Sunday, May 13, 2007

Hears From Daughter Who Was Kidnapped 12 Years Ago

1910

PITTSBURGH, Nov. 2. — A letter in the mail of Francis E. Fairman, a notary, with offices in the Frick building, deeply interested him, but when he reached the bottom of the first page he leaped from his chair and shouted "My daughter. Thank heaven I have heard from her at last — the first time in twelve years since she was kidnapped from me."

In a few days the kidnapped girl, Edith May Fairman, aged 19, now a trained nurse in Norwalk, Conn., will come here to live with her father and brother.

When Fairman recovered his composure he said:

"Twelve years ago I was a prosperous business man in Brooklyn, N. Y. One day I went home from my office to find my wife had disappeared. She was tired of me, she said in a letter several months later. A month after she left I went to St. Louis, where I stayed six months as an engineer in the employ of the United States army. Then I returned to Brooklyn.

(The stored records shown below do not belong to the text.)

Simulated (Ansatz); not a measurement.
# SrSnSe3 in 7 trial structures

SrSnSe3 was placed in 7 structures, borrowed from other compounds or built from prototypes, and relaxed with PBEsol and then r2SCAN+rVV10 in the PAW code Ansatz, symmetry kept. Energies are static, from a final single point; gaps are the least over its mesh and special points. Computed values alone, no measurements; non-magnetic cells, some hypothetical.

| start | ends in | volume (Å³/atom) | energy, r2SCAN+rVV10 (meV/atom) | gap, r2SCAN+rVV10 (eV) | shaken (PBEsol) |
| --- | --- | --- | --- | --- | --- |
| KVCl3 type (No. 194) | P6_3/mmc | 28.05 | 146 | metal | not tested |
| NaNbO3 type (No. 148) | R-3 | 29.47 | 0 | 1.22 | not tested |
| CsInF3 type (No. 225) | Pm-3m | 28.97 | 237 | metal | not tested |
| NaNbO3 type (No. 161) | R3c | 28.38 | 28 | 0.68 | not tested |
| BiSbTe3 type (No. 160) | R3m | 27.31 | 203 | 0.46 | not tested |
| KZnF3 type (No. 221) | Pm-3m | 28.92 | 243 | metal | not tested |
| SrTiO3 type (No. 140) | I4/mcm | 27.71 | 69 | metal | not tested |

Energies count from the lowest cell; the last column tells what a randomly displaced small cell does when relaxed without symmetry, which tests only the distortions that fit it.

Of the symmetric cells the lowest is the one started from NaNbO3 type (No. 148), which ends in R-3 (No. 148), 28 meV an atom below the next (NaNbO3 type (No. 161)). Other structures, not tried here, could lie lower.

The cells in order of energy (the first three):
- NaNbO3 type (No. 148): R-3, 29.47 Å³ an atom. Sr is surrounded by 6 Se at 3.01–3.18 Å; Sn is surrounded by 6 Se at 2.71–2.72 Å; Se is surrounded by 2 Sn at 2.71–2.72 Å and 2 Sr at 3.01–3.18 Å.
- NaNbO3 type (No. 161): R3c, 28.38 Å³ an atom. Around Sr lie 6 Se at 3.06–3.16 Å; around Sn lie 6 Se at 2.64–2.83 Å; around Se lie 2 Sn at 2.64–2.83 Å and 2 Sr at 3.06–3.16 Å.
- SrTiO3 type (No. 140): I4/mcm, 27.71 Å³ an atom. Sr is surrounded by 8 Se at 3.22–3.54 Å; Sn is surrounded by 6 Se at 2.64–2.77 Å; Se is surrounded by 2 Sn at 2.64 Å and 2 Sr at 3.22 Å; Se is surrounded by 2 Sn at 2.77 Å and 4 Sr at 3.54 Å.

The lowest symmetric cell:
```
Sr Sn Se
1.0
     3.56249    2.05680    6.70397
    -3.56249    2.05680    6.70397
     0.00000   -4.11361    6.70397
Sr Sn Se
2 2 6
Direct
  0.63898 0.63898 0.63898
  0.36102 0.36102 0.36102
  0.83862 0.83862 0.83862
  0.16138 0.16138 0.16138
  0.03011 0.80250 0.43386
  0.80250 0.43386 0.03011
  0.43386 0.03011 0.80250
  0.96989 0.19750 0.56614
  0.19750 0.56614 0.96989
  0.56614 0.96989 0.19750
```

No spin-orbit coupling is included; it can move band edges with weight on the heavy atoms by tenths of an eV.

"One evening several weeks afterward I returned home from my office to find that my daughter had disappeared. Several months later a letter, dated at a town in Nova Scotia, demanded $10,000 for her return home. I didn't have that amount of money, so I went to Nova Scotia to see if I could find my daughter. I made five trips before I found her.

"Trains run only once a week from the little town where I recovered my daughter and while we waited at a hotel I allowed her to attend school. The first day she went to school she didn't return to me, and I haven't seen her since."

—New Castle News, New Castle, PA, Nov. 2, 1910, p. 6.